As organizations pursue their digital transformation dreams, they’ll migrate from on-premises SIEM to cloud-based SIEM. In the process of doing so, CISOs are taking a closer look at their previous security incident and event log retention policies, and revisiting past assumptions and processes.
For organizations needing to maintain a smorgasbord of industry compliance and regulatory requirements, overall event log retention will range from one year through to seven. Many organizations find that a minimum of one year meets most mandated requirements but err on the side of retaining between three to four years – depending on what their legal counsel advises.
With public cloud, data retention spans many different options, services, and price points. Backups, blob storage, “hot” access, “cold” access, etc. – there are endless ways to store and access security events and logs. With cloud storage dropping in price year-on-year, it’s cheap and easy to just store everything forever – assuming there’s no rush or requirement to inspect the stored data. But hot data, more expensive than the cold option, gives defenders the quick access they need for real-time threat hunting. Keeping data hot for SIEM use is inevitably one of the more expensive data storage options. A balance needs to be struck between having instant access to SIEM for queries and active threat hunting, and long-term regulatory-driven storage of event and log data. Can an optimal storage balance be achieved?

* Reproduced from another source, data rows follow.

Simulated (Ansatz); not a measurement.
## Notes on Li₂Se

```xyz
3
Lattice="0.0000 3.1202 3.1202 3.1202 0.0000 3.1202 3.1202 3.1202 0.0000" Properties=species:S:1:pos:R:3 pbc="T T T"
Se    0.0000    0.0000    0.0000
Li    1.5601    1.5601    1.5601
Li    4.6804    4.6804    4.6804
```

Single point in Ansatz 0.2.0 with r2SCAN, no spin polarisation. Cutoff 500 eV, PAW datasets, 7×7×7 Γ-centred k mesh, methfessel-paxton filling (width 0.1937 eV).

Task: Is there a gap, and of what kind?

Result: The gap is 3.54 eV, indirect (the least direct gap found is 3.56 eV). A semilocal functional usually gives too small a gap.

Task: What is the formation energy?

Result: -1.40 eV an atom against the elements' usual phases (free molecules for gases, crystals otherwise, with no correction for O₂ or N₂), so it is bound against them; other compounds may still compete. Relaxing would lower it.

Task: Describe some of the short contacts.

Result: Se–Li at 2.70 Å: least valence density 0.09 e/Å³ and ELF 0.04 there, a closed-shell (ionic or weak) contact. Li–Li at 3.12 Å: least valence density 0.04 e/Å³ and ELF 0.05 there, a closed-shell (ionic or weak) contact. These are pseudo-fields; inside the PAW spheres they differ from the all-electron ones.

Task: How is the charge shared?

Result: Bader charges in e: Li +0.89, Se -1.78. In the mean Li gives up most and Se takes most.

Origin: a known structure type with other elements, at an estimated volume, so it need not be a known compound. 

Widely available public threat reports for the last couple of years provide a “mean-time” to breach discovery ranging from 190 to 220 days and a breach containment window of between 60 to 100 days. Therefore, keeping 220 days of security event logs “hot” and available in a cloud SIEM would statistically only help with identifying half of an organization’s breaches. Obviously, a higher retention period makes sense – especially for organizations with less mature or less established security operations capabilities.
However, a sizable majority of SIEM-discoverable threats and correlated events are detectable in a much shorter timeframe – and rapidly detecting these breaches naturally makes it considerably more difficult for an adversary to maintain long-time persistence. For example, automatically piecing together the kill chain for an email phishing attack that led to a malware installation, that phoned home to a malicious C&C, which had then brute-forced the administrative access to a high value server is almost trivial for cloud SIEM (assuming appropriate logging was enabled). Nowadays, such a scenario (or permutation of that scenario) likely accounts for near half of all enterprise network breaches.
My advice to organizations new to cloud SIEM is to begin with a rolling window of one year’s worth of event logs while measuring both the frequency of breaches and time to mitigate. All older event logs can be stored using cheaper cloud storage options and needn’t be immediately available for threat hunting.
Depending on the security operations teams’ capacity for mitigating the events raised by cloud SIEM, it may be financially beneficial to reduce the rolling window if the team is overwhelmed with unresolvable events. I’d be hesitant to reduce that rolling window. Instead, I would recommend CISOs with under-resourced teams find and engage a managed security services provider to fill that skills gap.
A question then arises as to the value of retaining multiple years of event logs. Is multi-year log retainment purely a compliance tick-box?
While day-to-day cloud SIEM operations may focus on a one-year rolling window, it can be beneficial to organize a twice-annual threat hunt against several years of event logs using the latest available threat intelligence and indicator of compromise (IoC) information as seeds for investigation. These periodic events have two objectives: reduce your average monthly cloud SIEM operating costs (by temporarily loading and unloading the historic data) and allow teams to change mode and “deep dive” into a broader set of data while looking for “low and slow” compromises. If an older breach is detected, incrementally older event logs could be included in the quest to uncover the origin point of an intruder’s penetration or full spectrum of records accessed.
Caution over infinite event log retention may be warranted, however. If the breached organization only has a couple years of logs, versus being able to trace breach inception to, say, four years earlier, their public disclosure to customers may sound worse to some ears (including regulators). For example, disclosing “we can confirm customers over the last two years are affected” is a weaker disclosure than “customers since July 4th 2015 are affected”. Finding the sweet-spot in log retention needs to be a board-level decision.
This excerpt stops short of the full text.